Much has changed in the Conservative Party - as it has in the Labour Party - during my adult life. Recent changes in my party have not been to the good. At the end of its period of office, just over a year ago, we had a Conservative government which was standing on its head its own established penal policy. Claims by the then Home Secretary that "prison works" and the introduction of measures which imposed mandatory sentencing on the judiciary were populist and unworthy.

Since leaving office the leaders of my party have been progressively turning away from our established policies towards the European Union. As formerly it was my party who was committed to a strong but compassionate penal policy so it was also my party who was committed to make the EU work as an economic union. It was my party who negotiated our entry into the EEC. It was my party who negotiated and signed the Single European Act in which we expressly agreed the convergence policies for bringing into being the single currency. It was my party who negotiated and signed the Maastricht treaty in which we expressly agreed the establishment of economic and monetary union, including the single currency, albeit reserving in a protocol the right not to enter into its third stage without the consent of our parliament.

Laying aside some unfortunate comments by front-bench members of my party in the Commons, we should look to our leader's Fontainebleau speech of 19 May to know where my party now stands. It is, as Mr Hague told his audience, that we have just about reached the "limit to European integration". If we were to join the single currency we "could find [ourselves] trapped in the economic equivalent of a burning building with no exits" and "the British Conservative Party is against membership of the single currency now, and, subject to a ballot of party members, intends to oppose it at the next general election".

I have no doubt Mr Hague spoke with sincere conviction. I applaud and support the points he made on enlargement of the European Union and the need for greater accountability of its institutions, but the heart of this speech and the heart of the party, which he leads, is expressly separating itself from the further integration of the European Union and from the other member states in it. Far from seeking to be in the "heart of Europe" which, as expressed by our last prime minister, was my party's policy, we are now seeking to be apart from it.
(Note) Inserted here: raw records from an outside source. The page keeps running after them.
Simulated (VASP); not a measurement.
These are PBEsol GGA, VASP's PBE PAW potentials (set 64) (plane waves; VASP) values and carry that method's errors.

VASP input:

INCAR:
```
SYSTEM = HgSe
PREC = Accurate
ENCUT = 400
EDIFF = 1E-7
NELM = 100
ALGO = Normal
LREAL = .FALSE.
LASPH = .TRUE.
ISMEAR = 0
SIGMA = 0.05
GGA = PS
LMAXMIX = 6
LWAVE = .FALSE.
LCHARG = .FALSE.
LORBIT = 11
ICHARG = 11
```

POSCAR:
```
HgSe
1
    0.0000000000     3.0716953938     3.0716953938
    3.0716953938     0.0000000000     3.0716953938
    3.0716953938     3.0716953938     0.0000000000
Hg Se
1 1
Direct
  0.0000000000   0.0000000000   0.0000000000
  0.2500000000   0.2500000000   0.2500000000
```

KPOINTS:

The choice, for those in the Conservative Party who share my concerns, is to work inside the party to restore these commitments or to join another party which is committed to a strong but compassionate penal policy and which is committed (notwithstanding some strong contrary views from within its ranks) to make the EU work from inside.

The choice is party or policy. Difficult though it is, I believe the only honest choice is one of policy.

I have known for many years the present Home Secretary (as I have known for more years the former Home Secretary) and I am wholly confident that he is evolving strong and compassionate penal policies which were once the pride of my party. I am also wholly confident that the Prime Minister and his government are committed to making the EU work and to ensuring the accountability of its institutions so that the best interests of the people of the United Kingdom and of the European Union, as a whole, are served. From Monday I offer the Government my support in the House of Lords in both those commitments.